The strangest job I’ve done was being a stunt double in a rape scene for Gillian Anderson.
It was freezing, in the middle of the night, in the woods outside Birmingham. I had a little nightie around my neck, bent over a car bonnet, and as the other actor approached me, the director warned me that there would be “flesh on flesh!”.

Hugh Jackman threw me out of a boat once.
He rowed me into the middle of the lake, we had a pleasant little chit-chat, a little bit of hands-on, and he threw me over the side. I’d have done that job for free.

I guess I’ve got staying power.
Once I decide to do something, I’ll generally knuckle down and do it. That’s seen me through my stunt training, climbing French 8a and doing Font 7c+ boulder problems.

Goals motivate me now.
Over the years I’ve done a lot of pottering about. I wouldn’t change that, but now I want to achieve things. If this happens to be a particular grade then so be it. People often criticise the “numbers” approach, but that’s what I want, and if you don’t like it, tough.

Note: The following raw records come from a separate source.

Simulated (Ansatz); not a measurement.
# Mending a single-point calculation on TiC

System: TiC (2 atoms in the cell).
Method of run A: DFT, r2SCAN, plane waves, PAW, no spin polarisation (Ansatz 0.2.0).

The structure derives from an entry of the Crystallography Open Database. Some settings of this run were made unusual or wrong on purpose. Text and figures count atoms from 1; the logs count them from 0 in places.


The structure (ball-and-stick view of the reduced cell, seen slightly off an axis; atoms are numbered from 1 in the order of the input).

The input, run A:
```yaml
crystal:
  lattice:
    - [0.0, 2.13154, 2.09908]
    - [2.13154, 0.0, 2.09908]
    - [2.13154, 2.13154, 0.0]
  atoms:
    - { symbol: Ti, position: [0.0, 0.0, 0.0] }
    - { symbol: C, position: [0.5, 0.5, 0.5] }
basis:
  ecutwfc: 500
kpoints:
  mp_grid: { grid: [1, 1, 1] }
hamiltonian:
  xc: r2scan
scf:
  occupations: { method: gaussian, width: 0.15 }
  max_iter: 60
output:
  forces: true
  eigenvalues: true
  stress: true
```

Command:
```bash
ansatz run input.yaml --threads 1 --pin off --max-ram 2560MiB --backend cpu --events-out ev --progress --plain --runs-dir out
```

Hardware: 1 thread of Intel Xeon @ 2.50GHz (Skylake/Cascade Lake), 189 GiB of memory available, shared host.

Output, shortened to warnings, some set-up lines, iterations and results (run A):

Achieving female firsts doesn’t count for much.
I judge myself by those around me. I’ve climbed a lot with men, most of them climb Font 8a, and that’s nothing special in the general scheme of things. Of course I’d love to do one, but just for myself. First female 8a in Britain, or first Irish 8a, so what?

I used to be a dog musher on a sled in Canada.
The huskies were a law unto themselves. These days I’m training to be a dog behaviourist. It’s another one of my career aspirations, so I’ve trained my lurcher Fin to find my keys.

Climbers can be very selfish.
We can be very focused on what we want to achieve for ourselves. But still I know that the most important things for me are my family in Ireland and Andy, my partner.